On 14. Mar 2024, at 15:45, Oliver Smith-Denny <osde@linux.microsoft.com> wrote:

This does not appear to be the case with MSVC built binaries. I am
seeing that VirtualSize is the size of the data-initialized part of the
section.

What? :( So you are saying modern MSVC generates PEs that either have non-contiguous sections, or they have sections that contain zero-initialized portions explicitly? Both variants sound badly borked and should be investigated, even if only for resource constraints.

Just thinking about it, is there any chance you set ALIGN = FILEALIGN? Because then this will be invoked and your file will be converted to XIP: https://github.com/tianocore/edk2/blob/5572b43c6767f7cc46b074ae1fc288f6eccdc65d/BaseTools/Source/C/GenFw/GenFw.c#L612

BaseTools has no concept of what should be a XIP and what should not, so if a file somewhat qualifies, it will just always emit a XIP: https://github.com/tianocore/edk2/blob/5572b43c6767f7cc46b074ae1fc288f6eccdc65d/BaseTools/Source/C/GenFw/GenFw.c#L2150

In AUDK I addressed this by tying XIP to reloc stripping, but that is more of a convenient heuristic: https://github.com/acidanthera/audk/blob/13f99fa7cbde0829ba98e1e4f2a03891a0791ac6/BaseTools/Source/Python/GenFds/EfiSection.py#L293

Whereas on our ElfConverted binaries, what you say is true. The
difference concerns me.

Yes, very concerning. Would you mind sharing dumps (section table, etc.) and/or binaries (unless you indeed hit what I outlined above)? I recall MSVC to rather be more aggressive with space-savings, whereas ElfConvert would include section-alignment padding within the file (but not zero-init data).

Agreed. I have done further research and v2 uses VirtualSize. I was
initially led astray here because the ElfConvert tool sets VirtualSize
and SizeOfRawData to the SectionAlignment universally:

https://github.com/tianocore/edk2/blob/5572b43c6767f7cc46b074ae1fc288f6eccdc65d/BaseTools/Source/C/GenFw/ElfConvert.c#L134-L136

Yes… plenty of more things in the tool to lead people astray. :)

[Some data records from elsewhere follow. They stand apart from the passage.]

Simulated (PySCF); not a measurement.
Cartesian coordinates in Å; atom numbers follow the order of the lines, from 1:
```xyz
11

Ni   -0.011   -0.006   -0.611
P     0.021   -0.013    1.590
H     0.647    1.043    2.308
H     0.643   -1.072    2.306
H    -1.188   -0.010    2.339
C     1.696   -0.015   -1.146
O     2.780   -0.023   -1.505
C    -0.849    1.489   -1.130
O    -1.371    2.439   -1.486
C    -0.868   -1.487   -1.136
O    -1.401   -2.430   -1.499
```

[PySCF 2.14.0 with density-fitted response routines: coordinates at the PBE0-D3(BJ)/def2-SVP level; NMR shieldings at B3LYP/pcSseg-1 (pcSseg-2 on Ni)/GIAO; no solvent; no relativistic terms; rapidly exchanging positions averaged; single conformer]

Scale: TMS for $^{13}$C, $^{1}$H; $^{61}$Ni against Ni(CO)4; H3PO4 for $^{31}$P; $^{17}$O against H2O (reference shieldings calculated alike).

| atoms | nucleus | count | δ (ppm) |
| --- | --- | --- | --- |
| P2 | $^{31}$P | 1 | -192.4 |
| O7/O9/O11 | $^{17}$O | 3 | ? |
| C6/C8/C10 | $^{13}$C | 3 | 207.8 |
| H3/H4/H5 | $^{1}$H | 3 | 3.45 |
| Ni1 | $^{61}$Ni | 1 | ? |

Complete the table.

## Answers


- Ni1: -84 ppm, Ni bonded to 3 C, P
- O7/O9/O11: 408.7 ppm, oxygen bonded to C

Yep, the PE headers are definitely filled with information that can be
deduced from other sources and the spec is not very verbose, which is
why I definitely want to tread carefully here. For example, it says
SizeOfImage is the size of the image loaded into memory, which
current implementations seem to take to mean the sum of the headers
plus each section's VirtualSize rounded to the SectionAlignment (which
the spec does call out that SizeOfImage must be aligned to the
SectionAlignment). VirtualSize it says is also the size of the section
as loaded into memory, but current implementations (other than our
ElfConvert script which I'm currently investigating if we should
change that) seem to take this to mean the size of the initialized
data in memory, i.e. the "real" data from the image, not the zeroed
data to get to the SectionAlignment.

Do you have an example for that? I’m quite certain SizeOfImage should always cover the whole thing.

But the language in the spec
is almost identical between the two. And again, we have a difference
in our MSVC and gcc built binaries here.

Do we? :(

I agree with you there. That being said, the current Image record code
is, unsurprisingly, broken, and does need to be fixed. Can you review
the v2 of this? The only difference is that I changed to VirtualSize.

LGTM.

Do you think the code should be updated for the case of VirtualSize
== 0? In the current implementation, it will round 0 up to the
SectionAlignment

It should not. Well, it will technically round, but it will remain 0. It does not round up to the strictly next boundary, but if the current value is a multiple of the alignment (0 is a multiple of any alignment), it remains unchanged.

, which is what I believe will happen in the PE
loader, also, but want to get your thoughts on it.

This would still be a short term solution to fix the active bug
(ARM64 cannot boot a 64k pagesize Linux with a broken MAT table or
we will boot without the benefit of the MAT, if we happen to have
an aligned total region but not each entry, testing shows). I do
think it is a broken pattern to try to determine the image records
after we've loaded them into memory, the PE loader should create
them with the factual data of what was loaded.

There are many more broken patterns everywhere. Did you notice yet that the API itself is broken from the ground up? Not to keep “advertising” it, but maybe our paper will give you some fun too. :) https://arxiv.org/pdf/2012.05471.pdf

Best regards,

Marvin

Thanks,
Oliver